We drove around, saw more monkeys, more deer, more antelope, more ramparts, more ruined temples. The afternoon was wearing on. The rule is everyone out of the park by 5:30. It was clear Ash really wanted a sighting. We pulled off the dirt road, turned off the engine. No one talked. There was immense quiet. Off in the distance, there was an animal sound. I wouldn’t have identified it as anything special, maybe a bird, maybe anything. But Ash did. He said it was a sambar deer calling a warning out - a tiger was in the area! We waited and the sound got closer. And this was the amazing part: there was a palpable drama rising, you could feel it. The whole forest was tracking the presence of this focused danger. Ash whispered out a couple times, ‘there’s 2 of them’ and ‘they’re coming closer.’ Only a single barking sound which, once it had been identified for me, was clear and unmistakable. Sounded several times, a single tone, minutes apart, closer. And this was the thing: this sense of drama, of something about to happen. Everything alert. Atmospherics changing.

Ash signaled to the driver to start up and we drove on, over a small rise in the road and there she was, loping down her way, a tiger, not the least bit concerned of our presence. From the back, a beige color, perfectly blending with the colors of the dusty road, the dry trees, everything there. The drama had capped and there it was! She didn’t pick up speed, didn’t look back at us, just strolled a bit (they are said to like walking the roads, being lazy creatures, due to easy transit opportunity) and then walked up a ridge into some trees.
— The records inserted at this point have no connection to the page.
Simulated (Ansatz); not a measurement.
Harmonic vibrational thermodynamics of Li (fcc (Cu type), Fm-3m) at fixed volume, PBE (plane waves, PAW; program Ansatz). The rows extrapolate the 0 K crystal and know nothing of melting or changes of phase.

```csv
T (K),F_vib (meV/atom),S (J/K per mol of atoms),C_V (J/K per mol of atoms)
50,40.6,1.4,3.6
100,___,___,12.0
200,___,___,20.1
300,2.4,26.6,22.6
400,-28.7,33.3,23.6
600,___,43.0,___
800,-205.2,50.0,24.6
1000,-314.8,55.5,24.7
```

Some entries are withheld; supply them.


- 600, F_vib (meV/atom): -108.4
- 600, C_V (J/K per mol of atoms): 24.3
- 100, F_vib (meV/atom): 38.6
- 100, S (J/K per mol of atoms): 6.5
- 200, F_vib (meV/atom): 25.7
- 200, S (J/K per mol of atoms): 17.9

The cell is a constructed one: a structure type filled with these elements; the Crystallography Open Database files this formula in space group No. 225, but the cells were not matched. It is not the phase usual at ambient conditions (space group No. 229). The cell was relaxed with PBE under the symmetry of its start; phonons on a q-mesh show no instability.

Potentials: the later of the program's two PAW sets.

We followed along and could just make out some glance of her walking along. A herd of deer stood by the road, grazing, alert - not to us, but to her. Hyper-alert, ready to flee. One let out a loud, brief warning bark. The cat continued, uninterested in these deer or us, and circled back, 200 feet ahead of us, crossing the road in front of us. That’s the view you see in this photo. Scott got it with his zoom. Cat walking along, no rush, knowing her territory.